Can anyone help with basics of a charge controller's absorption stage?

kwb

Hello,

I'm trying to model an off-grid solar system and any insight into how a charge controller works would be very helpful!

To begin, this is a three-stage charge controller that goes through "bulk," "absorption," and "float" modes of operation.

The bulk stage seems very straightforward- the controller finds the panel's MPPT, steps the voltage down to the battery's terminal voltage, and passes as much current as is possible until the battery's voltage rises to the level where it switches over to the absorption stage.

Absorption is a little more confusing, though. I understand that what the controller is trying to do is hold battery terminal voltage more-or-less steady while it slowly throttles the current flowing into the battery by letting the solar panel move away from its MPPT. The controller I'm modelling (An Outback FLEXMax) does that by setting a timer for the absorption stage. But, what exactly is it doing during that time period? Is it setting a current that is allowed to flow into the battery? Does that mean that the controller is trying to find an operating point on the panel's IV curve that it can convert to the battery terminal voltage and the current it wants? If so, how does it know where its set points should be when you connect a load to the charge controller on the battery side, where it will also draw current?

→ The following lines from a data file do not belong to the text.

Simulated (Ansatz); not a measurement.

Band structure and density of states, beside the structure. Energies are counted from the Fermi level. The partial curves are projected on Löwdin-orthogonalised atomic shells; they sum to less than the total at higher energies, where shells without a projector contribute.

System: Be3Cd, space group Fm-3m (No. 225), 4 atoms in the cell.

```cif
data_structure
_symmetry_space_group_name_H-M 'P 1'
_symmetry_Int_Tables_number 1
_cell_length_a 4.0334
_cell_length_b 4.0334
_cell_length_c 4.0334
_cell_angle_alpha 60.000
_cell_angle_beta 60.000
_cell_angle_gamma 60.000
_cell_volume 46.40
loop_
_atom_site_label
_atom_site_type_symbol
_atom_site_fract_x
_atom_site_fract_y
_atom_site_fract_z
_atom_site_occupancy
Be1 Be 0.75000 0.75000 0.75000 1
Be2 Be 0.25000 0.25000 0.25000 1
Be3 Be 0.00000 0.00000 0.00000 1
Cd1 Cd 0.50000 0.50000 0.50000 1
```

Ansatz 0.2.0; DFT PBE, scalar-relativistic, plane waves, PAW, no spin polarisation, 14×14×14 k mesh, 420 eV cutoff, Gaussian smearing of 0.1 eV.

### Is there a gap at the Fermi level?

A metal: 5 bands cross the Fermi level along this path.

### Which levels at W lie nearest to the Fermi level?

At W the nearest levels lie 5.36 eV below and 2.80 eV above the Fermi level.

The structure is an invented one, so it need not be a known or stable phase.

Thanks in advance for your help!

BB.

Bulk is the controller pumping maximum current (limited by solar array/charge controller) into battery.

Absorb is when the battery voltage reaches the "absorb" set point. The charge controller holds the absorb voltage for 2-4 hours or so--And the battery "naturally" accepts less current as it approaches 100% full.

Float is just a lower set point voltage (to avoid over charging the battery bank)... Battery (and loads) accept current as needed.

The MPPT charge controller "sweeps" the array (takes from 0 to 100% of available current, while logging panel voltage) every 5-15 minutes or so. Goes back through list of Current*Voltage to find the "Maximum" power. MPPT controller will attempt to hold Vmp of panel by adjusting panel current up or down as needed (guessing a "close enough" explanation--there are many ways of doing this MPPT function)..

If the battery + loads need less power than the controller+solar array can provide, the charge controller simply takes less current from the solar array and lets the Vpanel rise (don't care).

If the output load is more wattage than the panel can supply--then the MPPT controller simply reduces its output current as needed to keep Vmp (voltage maximum power) at its calculated value. If the DC loads exceed the MPPT charge controller output current, then the battery bus voltage will fall and the battery will switch from charging to actually outputting current to support the loads.

-Bill

PNjunction

BB. wrote: »

Absorb is when the battery voltage reaches the "absorb" set point. The charge controller holds the absorb voltage for 2-4 hours or so--And the battery "naturally" accepts less current as it approaches 100% full.

Exactly - many new to battery charging don't realize that -naturally- means that the *battery itself* is the one doing the current limiting taper in the absorb stage, as long as the voltage is held limited at that point.

What is happening is that with a limitation on the upper voltage in the controller, as the battery terminal voltage continues to rise to try and meet the chargers upper voltage limit, less current flows because the difference in voltage (pressure if you will) becomes smaller and smaller as the battery charges and the voltage at the battery terminals eventually rises to the same voltage as the controller.

No difference in voltage means no more current flow, but it takes awhile to get to that point seen as a tapering of current in the absorb stage. All done by the battery simply charging up.

vtmaps

PNJ, you lost me, what am I missing?

PNjunction wrote: »

What is happening is that with a limitation on the upper voltage in the controller, as the battery terminal voltage continues to rise to try and meet the chargers upper voltage limit, less current flows because the difference in voltage (pressure if you will) becomes smaller and smaller as the battery charges

Huh? You were writing about absorb, but if the battery terminal voltage is rising, you are in bulk. If the current decreases during bulk, it is usually not the battery... it is the charger's power limitation. If charging power is limited, then as battery voltage goes up, battery current must go down. That is not the same thing as the tapering of current during absorb, where the voltage is constant.

PNjunction wrote: »

and the voltage at the battery terminals eventually rises to the same voltage as the controller.

If the voltage at the battery terminals and at the controller is not the same, then the cable is too long and thin.

--vtMaps

BB.

I think we are getting a bit lost in the weeds here... The battery terminal voltage is "set" by the charger during absorb... The battery itself has something like (what we would call in motors) "Back EMF" (electro-motive force).

More or less the state of charge, internal resistance, chemical reactions, etc. serve to "resist" current flow from the charger. The higher the state of charge, the less current will be allowed to flow--And, sort of, the higher Back EMF by the battery.

-Bill

Photowhit

I actually think the understanding that the battery limits the amount of current it accepts, is an important one for 'Off Grid' people, who deal with batteries every day.

It might be good to note that if the system has minimal loads, the Flex Max (I believe) is capable of letting the amount of amps passing into the battery turn off absorb. Called 'End Amp' this will work if you have minimal loads on the battery since the charging rate is measured at the charge controller so loads are not taken into account.